Recent estimates have put the annual number of UK citizens leaving their homeland and retiring abroad at around 300,000. James Cartwright, Senior Product Analyst at financial information services QROPS Review has advised hundreds of budding expats on investment opportunities, pension schemes and buying property overseas. With more and more Brits setting their sights on sunnier climes, we asked him for his tips for dealing with the difficulties and trials of shifting your life to another country.
Property
“The process of buying property overseas can be beset with pitfalls, and the foreign real estate market can often be very difficult to navigate. Many countries impose regulations and restrictions on properties purchased by foreigners, so make sure you’re au fait with the rules before you consider making a purchase.

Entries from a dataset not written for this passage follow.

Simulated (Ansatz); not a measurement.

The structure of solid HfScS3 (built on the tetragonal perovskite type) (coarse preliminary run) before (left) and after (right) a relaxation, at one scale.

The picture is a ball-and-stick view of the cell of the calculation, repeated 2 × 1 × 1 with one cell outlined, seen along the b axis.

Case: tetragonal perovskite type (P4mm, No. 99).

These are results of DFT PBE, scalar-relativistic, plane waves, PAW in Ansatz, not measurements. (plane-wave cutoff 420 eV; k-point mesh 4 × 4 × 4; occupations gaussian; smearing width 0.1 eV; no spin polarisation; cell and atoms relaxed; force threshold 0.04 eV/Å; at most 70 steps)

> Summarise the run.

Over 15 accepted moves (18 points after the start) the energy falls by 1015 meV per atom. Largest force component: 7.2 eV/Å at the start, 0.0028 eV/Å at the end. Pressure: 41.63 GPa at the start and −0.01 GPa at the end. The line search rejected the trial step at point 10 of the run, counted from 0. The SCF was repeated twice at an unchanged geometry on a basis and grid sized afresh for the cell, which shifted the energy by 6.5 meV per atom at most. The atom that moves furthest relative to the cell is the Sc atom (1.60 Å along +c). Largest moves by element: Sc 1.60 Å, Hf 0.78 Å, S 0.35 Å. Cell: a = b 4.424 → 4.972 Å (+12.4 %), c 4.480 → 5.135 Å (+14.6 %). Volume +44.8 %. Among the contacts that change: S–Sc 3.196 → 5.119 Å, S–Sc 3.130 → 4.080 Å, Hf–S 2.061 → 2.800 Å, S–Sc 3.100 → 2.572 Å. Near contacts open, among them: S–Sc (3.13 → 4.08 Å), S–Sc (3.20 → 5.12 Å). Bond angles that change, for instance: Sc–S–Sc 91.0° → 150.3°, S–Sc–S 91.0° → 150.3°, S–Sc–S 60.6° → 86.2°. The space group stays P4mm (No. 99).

“If you do get far enough to arrive at a deal, be sure to investigate your financing options. Oftentimes it’s smarter to take out a loan in the local currency, rather than doing so in the UK and awaiting a beneficial exchange rate.
“Also be aware of your tax commitments to the UK and your chosen destination. Be sure to have your contract translated by a professional so as to avoid any misunderstandings.”
Voting Rights and Potential Legal Issues
“Issues such as inheritance taxes, divorce and custody settlements are often handled incredibly differently in different nations. Many nations have reciprocal agreements with the UK to allow these expat disputes to be settled according to UK law, but this doesn’t ensure that there won’t be an overly drawn-out process. Be sure to investigate whether your destination country has a reciprocal agreement with the UK. It might not be a joy to think about, but if you’re spending your twilight years abroad, you may well be ending your life there. Be sure to have your affairs in order before you make the move.
“As far as voting rights are concerned, UK expats have the right to vote in UK elections for 15 years after departing the UK. This may be set to change as there are currently groups rallying to nullify this restriction.”
Frozen State Pensions
“As you’ll be aware, UK state pensions are calculated by these three criteria: your contribution to National Insurance, inflation rates and your tax rate, and for UK pensioners most non-Commonwealth destinations within the European Economic Area offer flexible rates.
“However, it should be made clear that expats choosing to retire in a Commonwealth country or outside of the EEA, your pension is subject to becoming frozen. This is a fixed rate determined by the date that you leave the UK or the date of your first payment. This means that if you’re planning on spending the next 20 years in your new country then you’ll likely find that your state pension won’t be enough to support you. Make sure your employment pension plan (or plans) will be sufficient to keep you going.
UK expat groups are currently battling to change these restrictions, but have made little headway and seem ultimately unlikely to affect a change.”
Healthcare
“If you’re of retiring age then it’s clear that healthcare will be an important facet of your life. Thankfully, the UK does have agreements with many nations that enable you to transfer your current healthcare plan.
“However, it’s important to make sure you investigate this beforehand, as foreign healthcare plans may not cover all services and may prove more costly than you anticipated. Ultimately, proper health cover is an essential part of your retirement plan and should not be done on the cheap”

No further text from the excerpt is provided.